Nonresidential Construction Shows Vigor
Market grows despite housing slump, AGC says
Nonresidential construction employment increased in January, implying that the spending rise of 2007 will continue, according to Ken Simonson, chief economist for the Associated General Contractors of America (AGC). Simonson was commenting on two new economic releases, January payroll employment from the Bureau of Labor Statistics (BLS) and December construction spending from the Census Bureau.
"A 3.5 percent jump in employment of architects and engineers since January 2007 also suggests that nonresidential activity will remain positive," Simonson says. "Total construction employment fell by 27,000 in January, seasonally adjusted, but all of those losses occurred in residential building and specialty trades.
"Census figures for December show nonresidential construction spending jumped almost 16 percent from a year earlier, which could only have occurred with a sharp rise in employment," Simonson says. "The 'missing' employees work for specialty trade contractors — firms that entered the database as residential but are now busy installing wallboard, wiring and plumbing in schools, hotels and offices rather than houses."

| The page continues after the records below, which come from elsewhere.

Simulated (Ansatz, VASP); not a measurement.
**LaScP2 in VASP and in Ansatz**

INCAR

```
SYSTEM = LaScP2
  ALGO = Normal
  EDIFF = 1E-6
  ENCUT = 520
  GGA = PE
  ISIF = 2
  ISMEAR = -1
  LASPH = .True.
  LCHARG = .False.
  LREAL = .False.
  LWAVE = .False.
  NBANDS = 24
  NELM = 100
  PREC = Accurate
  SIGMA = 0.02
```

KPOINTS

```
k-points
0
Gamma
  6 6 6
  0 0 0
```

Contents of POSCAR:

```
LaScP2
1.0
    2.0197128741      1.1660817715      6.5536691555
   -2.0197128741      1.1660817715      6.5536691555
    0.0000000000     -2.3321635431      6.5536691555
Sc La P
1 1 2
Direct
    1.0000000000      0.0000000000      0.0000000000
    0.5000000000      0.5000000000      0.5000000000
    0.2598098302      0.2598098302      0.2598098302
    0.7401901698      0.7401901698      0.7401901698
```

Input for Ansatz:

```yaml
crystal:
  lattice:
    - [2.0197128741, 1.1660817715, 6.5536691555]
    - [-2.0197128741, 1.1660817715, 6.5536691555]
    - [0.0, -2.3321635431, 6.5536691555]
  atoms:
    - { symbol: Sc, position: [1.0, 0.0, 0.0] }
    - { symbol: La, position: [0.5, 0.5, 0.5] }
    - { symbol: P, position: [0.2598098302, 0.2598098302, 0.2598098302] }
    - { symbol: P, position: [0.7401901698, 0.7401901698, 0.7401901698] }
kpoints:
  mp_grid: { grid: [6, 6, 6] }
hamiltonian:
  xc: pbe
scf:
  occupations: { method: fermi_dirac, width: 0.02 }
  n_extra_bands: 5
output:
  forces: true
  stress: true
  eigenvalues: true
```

Simonson says materials costs are accelerating again, particularly diesel fuel and steel.
"States have identified billions of dollars of infrastructure projects that are ready to go if the federal government will supply more funding," Simonson says. "If Congress is intent on passing a 'stimulus' bill, it should include infrastructure money to keep construction workers on the job and offset some of states' lost purchasing power."